In With the Old

Le CapricePhoto: Melissa Hom/New York Magazine

If you’re one of those sad, obsessive souls who spend their evenings wandering the city from one hot new restaurant to the next, the Great Bust of the late aughts was, in certain respects, a golden time. Prices were down all over town, formerly imperious waiters turned suitably groveling, and if you wanted a decent table at an exclusive restaurant, you were usually in luck. But there have been signs recently that this halcyon era is coming to an end. Downtown demigods like David Chang and April Bloomfield are opening ambitious new ventures farther uptown (Má Pêche, in the Chambers Hotel, and the Breslin, at the Ace), and for the first time in years, Danny Meyer is rolling out an ambitious upscale restaurant (Maialino, in the Gramercy Park Hotel) instead of a burger joint. And when I called to book a table at Le Caprice, the new high-end bistro at the Pierre, the uninterested voice on the other end of the line informed me that their tables were booked for the week. “What about next week?” I asked plaintively. “I’m sorry, sir,” said the voice. “That’s full up, too.”

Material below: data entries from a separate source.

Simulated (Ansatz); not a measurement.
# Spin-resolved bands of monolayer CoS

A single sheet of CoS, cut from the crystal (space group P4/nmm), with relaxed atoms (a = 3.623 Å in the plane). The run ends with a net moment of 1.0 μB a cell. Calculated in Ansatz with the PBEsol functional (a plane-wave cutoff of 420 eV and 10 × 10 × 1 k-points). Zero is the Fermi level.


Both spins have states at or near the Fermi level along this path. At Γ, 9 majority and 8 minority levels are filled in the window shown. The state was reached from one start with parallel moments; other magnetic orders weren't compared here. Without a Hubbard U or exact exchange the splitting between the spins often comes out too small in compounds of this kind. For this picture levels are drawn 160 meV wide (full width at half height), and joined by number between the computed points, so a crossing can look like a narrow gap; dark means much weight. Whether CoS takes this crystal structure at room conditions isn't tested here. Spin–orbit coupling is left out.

Le Caprice is part of a group of swank London restaurants (including the Ivy and the original Le Caprice in Piccadilly), which may explain the patina of old-fashioned Euro snootiness that permeates the operation. Not that you’d expect anything less at the Pierre, which has recently undergone a $100 million renovation at the hands of its new Indian owners, the Taj Hotel group. This bistro has its own white-gloved doorman, and an awning leading onto Fifth Avenue with its name embroidered in gold. The long, low room looks like a grand, Gilded Age train car done over by Noël Coward and his friends in Art Deco tones of black and pearly white. The floors are fashioned from polished white marble, the black walls trimmed with glinting silver, and the lighting sconces made from stainless steel and chrome. The staff speak in a variety of Continental accents (French for our waiter, London posh for the maître d’), and no one at my table was surprised when the tinkling of live piano music began floating over the tables as cocktails were being served.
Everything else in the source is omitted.